[24987] in Perl-Users-Digest
Perl-Users Digest, Issue: 7237 Volume: 10
daemon@ATHENA.MIT.EDU (Perl-Users Digest)
Tue Oct 12 18:12:06 2004
Date: Tue, 12 Oct 2004 15:10:21 -0700 (PDT)
From: Perl-Users Digest <Perl-Users-Request@ruby.OCE.ORST.EDU>
To: Perl-Users@ruby.OCE.ORST.EDU (Perl-Users Digest)
Perl-Users Digest Tue, 12 Oct 2004 Volume: 10 Number: 7237
Today's topics:
String and Array Programming in Perl (DeveloperGuy)
Re: String and Array Programming in Perl <tadmc@augustmail.com>
Re: String and Array Programming in Perl <usa1@llenroc.ude.invalid>
Re: String and Array Programming in Perl <tadmc@augustmail.com>
Re: String and Array Programming in Perl <usa1@llenroc.ude.invalid>
undef takes forever <karlUNDERSCOREkramsch@yahooPERIODcom.invalid>
Re: undef takes forever <usa1@llenroc.ude.invalid>
Re: Using a variable size with the repetition quantifie (Philippe Aymer)
Re: Using a variable size with the repetition quantifie <pinyaj@rpi.edu>
Digest Administrivia (Last modified: 6 Apr 01) (Perl-Users-Digest Admin)

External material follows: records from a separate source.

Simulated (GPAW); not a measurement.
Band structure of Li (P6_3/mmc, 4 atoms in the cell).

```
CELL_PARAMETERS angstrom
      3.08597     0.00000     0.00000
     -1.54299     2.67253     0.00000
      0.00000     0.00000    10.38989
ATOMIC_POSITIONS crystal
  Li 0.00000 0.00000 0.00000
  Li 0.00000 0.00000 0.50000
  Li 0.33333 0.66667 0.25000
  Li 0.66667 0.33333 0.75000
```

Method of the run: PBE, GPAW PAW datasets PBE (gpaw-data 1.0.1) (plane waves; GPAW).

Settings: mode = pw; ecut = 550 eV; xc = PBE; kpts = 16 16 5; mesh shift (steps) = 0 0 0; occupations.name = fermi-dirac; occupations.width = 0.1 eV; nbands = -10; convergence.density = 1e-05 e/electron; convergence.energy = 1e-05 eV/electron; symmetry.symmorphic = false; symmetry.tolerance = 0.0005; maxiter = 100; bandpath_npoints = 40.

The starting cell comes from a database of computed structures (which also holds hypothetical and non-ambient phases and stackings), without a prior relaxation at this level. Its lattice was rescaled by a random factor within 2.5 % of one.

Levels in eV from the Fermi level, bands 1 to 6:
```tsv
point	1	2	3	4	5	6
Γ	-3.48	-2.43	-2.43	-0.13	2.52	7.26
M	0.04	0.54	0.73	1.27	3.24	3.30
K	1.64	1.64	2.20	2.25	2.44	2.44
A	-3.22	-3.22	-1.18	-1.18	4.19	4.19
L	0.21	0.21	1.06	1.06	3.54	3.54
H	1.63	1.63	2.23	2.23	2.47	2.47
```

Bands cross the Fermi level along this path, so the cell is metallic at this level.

----------------------------------------------------------------------
Date: 12 Oct 2004 12:20:14 -0700
From: Phillip.Small@gmail.com (DeveloperGuy)
Subject: String and Array Programming in Perl
Message-Id: <64f06fa2.0410121120.4b777d7c@posting.google.com>
I am very very new to Perl and am trying automate a process in my AIX
Unix box. I issed the command ps -aef and sent it to a file. How do
I get how many different users running programs, the total time for
each user in hours:minutes format, and who is running the longest
process and the program name? I am not familiar with using the loops.
I know that I can probably use the date command to specify the date.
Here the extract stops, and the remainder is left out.